Every word in the title is significant: it describes the interface between a terminal (DTE) to a modem (DCE) for the transfer of serial data.

Short for Recommended Standard-232C, a standard interface approved by the Electronic Industries Association (EIA) for connecting serial devices. In 1987, the EIA released a new version of the standard and changed the name to EIA-232-D. And in 1991, the EIA teamed up with Telecommunications Industry Association (TIA) and issued a new version of the standard called EIA/TIA-232-E. Many people, however, still refer to the standard as RS232C or just RS232.

Almost all modems conform to the EIA-232 standard and most personal computers have an EIA-232 port for connecting a modem or other device. In addition to modems, many display screens, mice, and serial printers are designed to connect to an EIA-232 port. In EIA-232 parlance, the device that connects to the interface is called a Data Communications Equipment (DCE) and the device to which it connects (e.g., the computer) is called a Data Terminal Equipment (DTE).

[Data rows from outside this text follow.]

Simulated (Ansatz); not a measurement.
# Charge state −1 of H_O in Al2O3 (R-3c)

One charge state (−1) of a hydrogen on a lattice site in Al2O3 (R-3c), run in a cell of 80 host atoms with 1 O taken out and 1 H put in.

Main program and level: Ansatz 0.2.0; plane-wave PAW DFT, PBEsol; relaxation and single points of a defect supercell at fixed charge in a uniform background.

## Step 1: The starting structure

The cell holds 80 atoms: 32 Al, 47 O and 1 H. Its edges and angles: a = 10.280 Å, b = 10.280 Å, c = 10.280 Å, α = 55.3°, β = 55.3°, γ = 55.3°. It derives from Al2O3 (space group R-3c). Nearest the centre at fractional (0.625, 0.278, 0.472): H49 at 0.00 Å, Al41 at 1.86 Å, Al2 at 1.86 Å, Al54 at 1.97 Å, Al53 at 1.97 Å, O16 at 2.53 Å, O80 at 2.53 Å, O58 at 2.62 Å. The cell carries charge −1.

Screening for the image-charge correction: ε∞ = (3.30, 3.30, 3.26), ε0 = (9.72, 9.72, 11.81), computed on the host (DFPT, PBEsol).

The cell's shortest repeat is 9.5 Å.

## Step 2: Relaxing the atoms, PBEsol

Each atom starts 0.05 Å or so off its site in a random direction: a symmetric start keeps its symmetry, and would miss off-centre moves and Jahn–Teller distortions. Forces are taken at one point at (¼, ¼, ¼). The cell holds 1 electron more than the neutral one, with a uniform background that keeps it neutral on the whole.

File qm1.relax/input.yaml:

The EIA-232 standard supports two types of connectors, a 25-pin D-sub type connector (DB25) and a 9-pin D-sub type connector (DB9). The type of serial communications used by PCs requires only 9 pins so either type of connector will work equally well.

Although EIA-232 is still the most common standard for serial communication, the EIA has recently defined successors to EIA-232 called RS422 and RS423. The new standards are backward compatible so that RS232 devices can connect to an RS422 port.

How is RS232 different from parallel?

In the past, most IBM PC and compatible computers were typically equipped with two serial ports and one parallel port. Although these two types of ports are used for communicating with external devices, they work in different ways.

A parallel port sends and receives data eight bits at a time over 8 separate wires. This allows data to be transferred very quickly; however, the cable required is bulkier because of the number of individual wires it must contain and cable distances are generally very short.

Parallel ports are typically used to connect a PC to a printer and are rarely used for much else. A serial port sends and receives data one bit at a time over one wire. While it takes eight times as long to transfer each byte of data this way, only a few wires are required. In fact, two-way (full duplex) communication is possible with only three separate wires – one to send, one to receive, and a common signal ground wire.

How is RS232 cabling pinned out? What does each pin do?

The number preceding each signal name corresponds to the pin number defined in the standard.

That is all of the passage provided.